Reuters reports HFR data showed global inflows into hedge funds was a record $126.5 billion in 2006, well above the $46.9 billion reported for 2005. The group said the number of hedge funds is now estimated at 10,500 worldwide, fueled by demand from institutional investors, pension funds and wealthy families.
However, hedge funds in aggregate failed to outperform the Standard & Poor’s 500 index for 2006, HFR said, according to Reuters. The HFRI Fund Weighted Composite Index returned 12.85% for 2006, compared to a 15.8% total return for the S&P 500 Index.
Some hedge fund strategies fared well in 2006, such as the HFRI Emerging Markets Index which returned 24.3% and event-driven and merger arbitrage strategies – which bet on prospects for corporate changes like mergers and restructurings – which gained 15.7% for the year. Also, funds of hedge funds saw inflows of $49.7 billion in 2006, compared with $9.5 billion in 2005.
A report from Bloomberg said fund funds of funds returned 10.4% in 2006, compared with 7.5% in 2005, according to HFR.

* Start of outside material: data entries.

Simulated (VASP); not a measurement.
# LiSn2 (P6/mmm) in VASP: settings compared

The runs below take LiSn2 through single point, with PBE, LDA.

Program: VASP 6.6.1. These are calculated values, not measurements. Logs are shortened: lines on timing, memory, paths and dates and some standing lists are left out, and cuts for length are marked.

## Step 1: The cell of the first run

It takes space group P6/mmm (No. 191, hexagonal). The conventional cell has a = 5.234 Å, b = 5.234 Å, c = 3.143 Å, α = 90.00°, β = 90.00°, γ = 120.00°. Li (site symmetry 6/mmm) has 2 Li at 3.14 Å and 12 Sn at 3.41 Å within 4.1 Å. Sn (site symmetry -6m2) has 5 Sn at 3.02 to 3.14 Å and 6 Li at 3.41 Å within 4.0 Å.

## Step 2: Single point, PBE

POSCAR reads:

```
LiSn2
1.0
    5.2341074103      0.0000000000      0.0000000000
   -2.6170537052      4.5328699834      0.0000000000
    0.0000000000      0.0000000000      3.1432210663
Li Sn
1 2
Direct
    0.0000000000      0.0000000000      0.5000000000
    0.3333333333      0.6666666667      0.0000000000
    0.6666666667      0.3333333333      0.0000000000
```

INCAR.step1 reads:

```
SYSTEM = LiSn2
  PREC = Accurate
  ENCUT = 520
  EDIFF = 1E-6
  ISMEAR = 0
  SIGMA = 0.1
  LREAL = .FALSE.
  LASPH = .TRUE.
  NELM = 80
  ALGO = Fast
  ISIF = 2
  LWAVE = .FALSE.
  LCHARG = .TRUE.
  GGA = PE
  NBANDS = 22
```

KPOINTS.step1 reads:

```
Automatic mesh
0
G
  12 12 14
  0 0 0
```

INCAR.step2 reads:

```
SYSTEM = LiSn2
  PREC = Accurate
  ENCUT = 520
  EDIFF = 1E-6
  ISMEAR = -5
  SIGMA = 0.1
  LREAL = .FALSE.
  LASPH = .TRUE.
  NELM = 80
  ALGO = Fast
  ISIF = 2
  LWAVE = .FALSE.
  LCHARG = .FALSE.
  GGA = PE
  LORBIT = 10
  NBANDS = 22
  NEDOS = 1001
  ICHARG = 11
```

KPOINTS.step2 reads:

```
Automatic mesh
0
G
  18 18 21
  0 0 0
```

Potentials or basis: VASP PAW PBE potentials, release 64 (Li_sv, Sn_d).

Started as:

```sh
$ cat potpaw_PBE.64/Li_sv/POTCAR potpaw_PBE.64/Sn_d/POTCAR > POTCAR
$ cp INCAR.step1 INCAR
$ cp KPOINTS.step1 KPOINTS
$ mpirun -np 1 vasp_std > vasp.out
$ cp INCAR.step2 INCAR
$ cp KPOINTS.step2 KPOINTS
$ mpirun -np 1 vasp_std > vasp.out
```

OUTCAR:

Hedge-fund inflows plunged 64% in the fourth quarter due in part to investors’ reaction to the collapse of Amaranth Advisors LLC. Fund managers attracted $15.8 billion in the final three months of the year, compared with $44.5 billion in the third quarter, HFR said, according to Bloomberg.
Amaranth collapsed in September 2006 after reporting a loss of 35% due to bad wagers on natural gas prices (See SD County Pension Nearly Doubles Loss Estimate from Amaranth Collapse ). Some investors shifted strategies after the collapse, HFR said.